Question

A radioactive nucleus is being produced at a constant rate $a$ per second. Its decay constant is $\lambda$. If ${N_0}$ are the number of nuclei at time $t = 0$ , then the maximum number of nuclei possible are?
A.$\dfrac{\alpha }{\lambda }$
B. ${N_0} + \dfrac{\alpha }{\lambda }$
C. ${N_0}$
D. $\dfrac{\lambda }{\alpha } + {N_0}$

Answer 1

Hint: In this question given that a radioactive nucleus is being produced at a constant rate. We have to find out when the maximum number of nuclei possible are and the number of nuclei is maximum when rate of decay is equal to rate of information. With the help of this we can find the required answer.


Complete step by step answer:
Question has given the value of $\dfrac{{DN}}{{Dt}}$
It is the rate of decay, and the source is the number of disintegrations per second and it is measured in units which are called Becquerels.
Which means,
$1Bq = 1$disintegration per seconds.
$\dfrac{{DN}}{{Dt}} = a$
And $\dfrac{{DN}}{{Dt}}$is always equal to $N \cdot \lambda $
$\dfrac{{DN}}{{Dt}} = N \cdot \lambda $
Since, we know that,
Maximum number of nuclei will be present when rate of decay $ = $rate of production of new nuclei i.e at steady state. So, in this case the maximum number of nuclei will present.
Which is $a = N \cdot \lambda $
Now, we have to calculate value of N, So
$N = \dfrac{a}{\lambda }$
So, the final value is $N = \dfrac{a}{\lambda }$,this is the correct answer.
According to this option A is the correct answer.
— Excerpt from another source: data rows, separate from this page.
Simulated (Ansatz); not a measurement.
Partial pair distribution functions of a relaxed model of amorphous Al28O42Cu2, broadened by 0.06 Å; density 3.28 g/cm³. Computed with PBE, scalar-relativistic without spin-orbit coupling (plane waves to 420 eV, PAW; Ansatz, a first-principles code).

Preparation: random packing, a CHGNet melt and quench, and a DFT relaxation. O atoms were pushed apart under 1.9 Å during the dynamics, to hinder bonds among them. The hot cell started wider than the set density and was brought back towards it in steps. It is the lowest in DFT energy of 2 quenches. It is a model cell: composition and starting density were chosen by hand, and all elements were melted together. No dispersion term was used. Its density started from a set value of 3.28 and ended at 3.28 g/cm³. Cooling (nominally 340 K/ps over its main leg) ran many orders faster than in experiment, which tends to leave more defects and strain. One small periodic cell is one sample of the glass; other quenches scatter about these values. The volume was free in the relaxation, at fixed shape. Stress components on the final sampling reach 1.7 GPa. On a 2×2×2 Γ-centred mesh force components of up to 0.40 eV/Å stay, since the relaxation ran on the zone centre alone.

Note: The things we have to remember for solving this question is that dn and dt is the rate of disintegration which is measured in per seconds and also remember the units. The material which is containing unstable nuclei is known as radioactive. Knowing all these things we can find the maximum number of nuclei possible. So, these are some important points we have to remember so that we can get the correct answer.